While inmates from the cities of Bluefield and Princeton also are housed in the regional system, the cost of paying for the incarceration of those inmates doesn’t fall on the cities, but instead the county.
“We work great with our municipalities,” Puckett said. “We are working well together on projects and infrastructure, but they aren’t mandated to pay the jail bill. The county pays for it all.”
If the commission continues to pay the full amount requested each month by the Regional Jail Authority, Puckett said the county would likely find itself in a major financial hole.
“Now the crazy part is we are already $100,000 over budget,” Puckett said. “So at best we are still going to have another $500,000 to pay between now and July 1 because that will be the end of the fiscal year.”
While some counties may use opioid settlement dollars to pay for the monthly regional jail bill, Puckett said this is something he doesn’t agree with adding it isn’t an effective use of those dollars.
While home confinement and other alternative sentencing programs do save the county money, ultimately there are inmates who must be housed each month in the regional jail system pending trial.

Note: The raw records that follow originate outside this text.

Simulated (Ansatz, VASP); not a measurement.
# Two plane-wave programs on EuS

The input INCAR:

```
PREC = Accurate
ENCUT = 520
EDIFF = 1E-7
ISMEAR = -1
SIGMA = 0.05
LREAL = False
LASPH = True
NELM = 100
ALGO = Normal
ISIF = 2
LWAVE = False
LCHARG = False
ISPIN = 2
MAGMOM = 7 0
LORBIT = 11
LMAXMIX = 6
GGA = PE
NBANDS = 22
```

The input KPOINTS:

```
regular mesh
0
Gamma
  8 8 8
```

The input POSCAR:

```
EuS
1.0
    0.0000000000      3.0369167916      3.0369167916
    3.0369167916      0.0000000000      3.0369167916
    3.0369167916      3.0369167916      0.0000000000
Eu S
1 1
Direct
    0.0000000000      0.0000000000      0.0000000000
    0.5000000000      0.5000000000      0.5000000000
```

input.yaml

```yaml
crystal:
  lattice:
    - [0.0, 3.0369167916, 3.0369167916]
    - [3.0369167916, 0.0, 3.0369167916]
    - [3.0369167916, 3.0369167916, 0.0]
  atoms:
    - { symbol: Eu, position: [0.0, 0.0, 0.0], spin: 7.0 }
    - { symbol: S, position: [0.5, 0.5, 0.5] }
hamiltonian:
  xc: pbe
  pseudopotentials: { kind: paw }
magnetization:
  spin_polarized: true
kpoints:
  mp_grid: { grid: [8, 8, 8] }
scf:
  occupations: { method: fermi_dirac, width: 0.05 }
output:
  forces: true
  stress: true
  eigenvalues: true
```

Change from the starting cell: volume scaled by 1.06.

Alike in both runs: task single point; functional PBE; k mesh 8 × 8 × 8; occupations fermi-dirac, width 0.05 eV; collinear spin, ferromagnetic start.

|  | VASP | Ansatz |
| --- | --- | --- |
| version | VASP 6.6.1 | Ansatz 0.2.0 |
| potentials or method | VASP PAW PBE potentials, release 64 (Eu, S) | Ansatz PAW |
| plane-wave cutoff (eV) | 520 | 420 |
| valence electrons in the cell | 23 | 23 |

“We save money by doing home incarceration,” Puckett said. “We save a significant sum of money by keeping people out of the jail.”
Ultimately it will be up to the West Virginia Legislature to solve the crisis, but Puckett said lawmakers to date have made little effort to address the exorbitant regional jail bills that are causing financial harm to the counties.
“The only revenue option we have is the tax payers,” he said. “And then what the Legislature will say is you have to live within your means. But how is that possible?”